Thursday, May 08, 2008

IFFB 2008: Frontrunner

I wish I was able to get my thoughts about something sorted out much quicker than I do. Whenever there's a Q&A or other discussion about a film right after seeing it, I find I have no questions. It took me a bit of time to figure out just why I didn't think that much of Frontrunner, although someone in the audience did ask just what Dr. Falal's platform was. That's when I found out that leaving such things out was a deliberate decision.

It makes sense, although I think it makes the film weaker. Ms. Williams said they wanted to focus on what it was like for a woman to be running for office in Afghanistan, and that's a laudable goal. I think we could have learned more from looking at this woman and her platform more closely. Put it this way - if a similar documentary were being made about the 2008 U.S. election, how compelling would we find Hilary Clinton or Barack Obama if their only apparent selling points were being female or black? Not very, right?

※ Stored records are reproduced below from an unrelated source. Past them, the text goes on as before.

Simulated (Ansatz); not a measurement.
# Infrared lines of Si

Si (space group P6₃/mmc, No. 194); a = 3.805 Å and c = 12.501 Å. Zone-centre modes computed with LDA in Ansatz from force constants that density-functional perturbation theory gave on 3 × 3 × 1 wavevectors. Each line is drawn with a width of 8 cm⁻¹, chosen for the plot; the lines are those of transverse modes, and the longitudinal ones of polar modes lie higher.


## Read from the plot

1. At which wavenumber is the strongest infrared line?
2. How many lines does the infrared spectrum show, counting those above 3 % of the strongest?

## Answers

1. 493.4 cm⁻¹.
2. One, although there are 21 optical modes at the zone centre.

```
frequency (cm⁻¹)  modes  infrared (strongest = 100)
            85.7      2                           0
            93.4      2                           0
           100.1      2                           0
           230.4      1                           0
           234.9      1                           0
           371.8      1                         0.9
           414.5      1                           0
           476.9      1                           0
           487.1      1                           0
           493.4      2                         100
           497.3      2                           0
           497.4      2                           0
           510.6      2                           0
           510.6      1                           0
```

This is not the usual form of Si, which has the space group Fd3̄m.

I also thought that this film presents a much tamer Afghanistan than Beyond Belief. I wonder if it's a matter of Frontrunner mostly being filmed in Kabul while Beyond Belief went to smaller villages; perhaps the cities are less conservative and more cosmopolitan.

Frontrunner

* * ¼ (out of four)
Seen 27 April 2008 at Somerville Theater #4 (Independent Film Festival of Boston)

The ending of Frontrunner is a matter of the public record, so I don't feel like I'm spoiling much of anything by saying that it does not have a triumphant fairy-tale ending: In Afghanistan's first democratic ever, after the ouster of the ouster of the Taliban, a woman is not elected president. But, to be blunt, we're not given a compelling case that she deserves to be.

That woman is Dr. Massouda Jalal; as the movie starts, we're shown that she was a surprising second-place finisher when a group of Afghani representatives got together to choose an interim president after the fall of the Taliban government. Four years later, she runs in the general election. She is the only woman on the nineteen-candidate ballot, and as such faces problems that the others don't, such as soldiers removing her campaign posters and religious leaders who flatly declares that the Koran forbids a woman from being in a position of authority over men, making her potential election sacreligious. Jalal points out other women who have led Muslim nations, but it's clear that some of her foes are not to be dissuaded, making it an uphill battle.

That Jalal is a woman running for president of a nation that until very recently had codified the oppression of women into law is remarkable, but it's far from the only remarkable thing going on. Consider that not only has this nation never had a democratic election before, but it has an extremely high rate of illiteracy. Experts from oversees have to be brought in to advise not only the candidates but the officials running the election. Ballots have to include pictures. The incumbent has an even greater advantage than usual; he appears on television every night, has international backing, and what seems like an almost unlimited budget compared to Jalal and others who are running their campaigns from their living rooms; Dr. Jalal's young children regularly running in and jumping on her lap during meetings. The election itself serves as a referendum on the very belief in democracy; hints of impropriety could cost the nation its faith in the process.

Where the film ultimately disappoints is in presenting Dr. Jalal's candidacy as much more than a novelty. She's an intelligent, capable person, but we never get a sense of what her individual accomplishments are such that she, rather than some of the other educated women we see, is a viable candidate for office. Director Virginia Williams takes great care to omit anything that would tell us about her platform or that of the other candidates. Her goal, I suppose, is to keep the focus on the challenges faced by a female candidate in this country, but it backfires; we wind up with "vote for the woman" and questionable logic along the lines of "well, men were in charge during the decades of war..." There's also something disheartening about her assertion that if she fails, she'll run again and again and again; it presents her as a candidate with no purpose other than running for office, which is hardly inspiring.

That's especially frustrating, because it's a very nicely made documentary otherwise. Williams has great access to her principle subject and the later parts of the film are very interesting: Voting irregularities start appearing, leading to Dr. Jalal having to engage in some politics in terms of how she'll react to the situation. It's the sort of in-the-trenches documentation of the nation's emerging political process that would have been much more interesting than the bland praise of her female-ness and motherliness we get.

Williams must have footage of that, but we rarely get to see anything that makes Dr. Jalal individual and interesting. That's not to diminish her accomplishment; even the 1.1% of the vote she did manage was remarkable. It might have seemed even more so if we'd gotten a chance to know her and her views a little better.

Also on EFC.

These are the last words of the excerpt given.